I think advances in tattoo removal will change the world.
Gone will be the days when the ridiculous tattoos you got in college will survive until they become an embarrassment to your grandchildren. Soon it will cost just about the same amount to remove your tattoo as it did to get it. Once the bane of the man or woman trying to change their image, with their new-found impermanence, it won’t be long until the standard erotic body art becomes even more common. Look for:
The classic tramp stamp
The placement of a tattoo either centered on the lower back or spreading across it, hip to hip. This tattoo is very widespread, despite the fact that society has decided that having one means you’re a whore. It may remain entirely above the waist of your pants, entirely below or dip in and out, but any version will attract the eyes to the region directly below it. However, there’s a good chance that it will be visible in public, unless mom jeans become more popular.
The reverse tramp stamp
This tattoo is almost identical to the original, except the placement is between the belly button and the genitals. Like the classic, it is designed to direct the eye downward.
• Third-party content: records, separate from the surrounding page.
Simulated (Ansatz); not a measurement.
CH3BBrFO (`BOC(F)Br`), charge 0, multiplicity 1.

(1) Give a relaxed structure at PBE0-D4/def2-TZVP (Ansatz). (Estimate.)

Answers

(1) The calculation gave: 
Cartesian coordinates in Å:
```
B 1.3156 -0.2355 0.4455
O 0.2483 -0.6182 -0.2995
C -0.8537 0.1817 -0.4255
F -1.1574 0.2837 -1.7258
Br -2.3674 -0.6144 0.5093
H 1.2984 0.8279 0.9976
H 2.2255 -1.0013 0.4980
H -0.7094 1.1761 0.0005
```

Scattered hip or butt tattoos
Possibly the most tasteful, these are usually guaranteed to be visible only when you have removed your pants. These tattoos don’t necessarily point anywhere, but like a broach on an old woman’s shirt, they provide a tasteful and pleasant accent to the area.
Communication tattoos
These signs originated with tramp stamps, which would only communicate the owner’s (perceived) promiscuity. The communication tattoo does this, and so much more, by spelling out a message that you would like your sexual partner to see. They can be found in many locations, such as the lower back (perfect for doggy-style anal or vaginal sex), above the genitals (for receiving oral sex) or upside down on the shoulders (for performing oral sex). If you’re really slutty, you may consider reminding your partner of your name in this space; the practical might consider a helpful arrow.
Tattoos on your actual genitals
OK, I’ll admit that I’ve never been tattooed, but it’s my understanding that ordinary tattoos hurt a lot. However, once you decide to tattoo your lips, rib cage, foot, hand, eyeball or pubic area, you have left behind the right to claim, “It hurt, but it wasn’t so bad.” These zones all have tons of nerve endings, and tattoos there cause pain I can’t even imagine enduring. In addition, altering this area becomes very personal, as most people are quite attached to this region as it is.
Although genital tattoos can be of an abstract design, the human mind is creative. A penis, vagina, anus or even a nipple can look like a great many things, and the genitals can be home to some of the funniest tattoos. The hilarity does tend to make the sexiness of the design go down. It would be pretty humorous and even a little hot to have sex with some dude who has emblazoned his tool to look like an actual nail (or a screw). However, like any joke, it will cease to be funny after approximately five tellings.
Then you’ll just have to be content with his stunning personality.